Benefits of Archiving Materials Science and Engineering Data

There is a growing realization within the global scientific community that the data generated in the course of research is an oft-overlooked asset with considerable residual value to other scientists and engineers, and that often a significant portion of the data is stored but not used. The following are several benefits of increasing access to materials science and engineering data in digital form:

Data Reuse

  • Scientific productivity and return on investment in research infrastructure

  • Secondary hypothesis testing

  • Reduction/elimination of paying for data generation multiple times

  • Comparisons with previous studies

  • Integration with previous and future work

  • Reproducing and checking analyses

  • Simplifying and enhancing subsequent systematic reviews and meta-analyses

  • Interdisciplinary research

  • Teaching

Incentives

  • Increasing academic credit (citations)

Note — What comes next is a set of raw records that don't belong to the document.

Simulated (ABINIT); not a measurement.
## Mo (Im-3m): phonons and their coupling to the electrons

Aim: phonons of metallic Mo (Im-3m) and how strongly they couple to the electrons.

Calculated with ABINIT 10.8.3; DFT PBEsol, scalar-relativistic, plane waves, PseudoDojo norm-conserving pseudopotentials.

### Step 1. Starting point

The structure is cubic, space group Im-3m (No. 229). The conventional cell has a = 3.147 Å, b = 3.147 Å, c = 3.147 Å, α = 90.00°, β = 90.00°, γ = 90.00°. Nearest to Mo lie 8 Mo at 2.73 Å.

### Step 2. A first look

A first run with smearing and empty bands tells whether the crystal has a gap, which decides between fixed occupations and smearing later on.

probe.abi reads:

  • Access to one’s own data at a future date

  • Convenience and security of cloud storage

Other

  • Validated reference datasets for testing algorithms/computations

  • Meeting funding agency requirements to share data

  • Reducing the potential for duplication of effort

  • Reduction of error and fraud

The MRS-TMS “Big Data” survey asked participants to evaluate whether given attributes would act as impediments or motivators to sharing data, Figure \ref{fig:IMPEDE}. \cite{TMSMRS} The bottom of the graph shows the largest impediments, which are primarily driven by legal considerations. The top of the graph demonstrates the strongest positive motivators are the increased attention and credit a researcher may draw for one’s work.

The impact on research productivity owing to the provision of well-calibrated, well-documented archival data products is clearly demonstrated in the case of NASA’s Hubble Space Telescope. Initially archival data was not used very extensively; the data suffered from spherical aberration, of course, resulting in a factor of 10 decrease in sensitivity from expectations. But in the early 1990s there was also somewhat of a stigma attached to using archival data for research: this was somehow not as good or pure as collecting one’s own data at a telescope. But times have changed, and HST archival data is now used in more than half of all peer-reviewed publications, by astronomers not affiliated with the teams who proposed for the original observations (see Figure \ref{fig:HST}). There are a number of reasons for the big increase in archival data use. HST observing time is very difficult to get, with typically a seven-to-one oversubscription ratio in the proposal process. All HST data is routinely pipeline processed, yielding an archive of “science ready” data products. All HST data becomes public after a nominal twelve-month proprietary period. And HST data taken for one purpose can often be utilized for studies of a substantially different intent. While this high level of re-use may not be achieved for all research experiments, the HST example clearly shows that a substantially improvement in research productivity can be achieved, at a very modest incremental cost, when proper care is taken in designing the data management system.